Lesson 11: Principal Components Analysis (PCA)

Printer-friendly versionPrinter-friendly version

Introduction

Sometimes data are collected on a large number of variables from a single population. As an example consider the Places Rated dataset below

Example: Places Rated

In the Places Rated Almanac, Boyer and Savageau rated 329 communities according to the following nine criteria:

  1. Climate and Terrain
  2. Housing
  3. Health Care & the Environment
  4. Crime
  5. Transportation
  6. Education
  7. The Arts
  8. Recreation
  9. Economics

Note that within the dataset, except for housing and crime, the higher the score the better. For housing and crime, the lower the score the better. Where some communities might do better in the arts, other communities might be rated better in other areas such as having a lower crime rate and good educational opportunities.

Objective

With a large number of variables, the dispersion matrix may be too large to study and interpret properly. There would be too many pairwise correlations between the variables to consider. Graphical display of data may also not be of particular help incase the data set is very large. With 12 variables, for example, there will be more than 200 three-dimensional scatterplots to be studied!

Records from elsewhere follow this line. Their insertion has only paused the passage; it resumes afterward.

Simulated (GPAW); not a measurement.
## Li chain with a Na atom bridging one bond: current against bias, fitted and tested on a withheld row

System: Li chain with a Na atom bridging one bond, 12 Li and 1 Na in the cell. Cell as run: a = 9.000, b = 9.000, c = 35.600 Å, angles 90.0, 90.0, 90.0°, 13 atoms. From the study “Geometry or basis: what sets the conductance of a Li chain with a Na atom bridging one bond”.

To interpret the data in a more meaningful form, it is therefore necessary to reduce the number of variables to a few, interpretable linear combinations of the data. Each linear combination will correspond to a principal component.

(There is another very useful data reduction technique called Factor Analysis, which will be taken up in a subsequent lesson.)

Learning objectives & outcomes

Upon completion of this lesson, you should be able to do the following:

  • Carry out a principal components analysis using SAS and Minitab
  • Assess how many principal components should be considered in an analysis;
  • Interpret principal component scores. Be able to describe a subject with a high or low score;
  • Determine when a principal component analysis may be based on the variance-covariance matrix, and when the correlation matrix should be used;
  • Understand how principal component scores may be used in further analyses.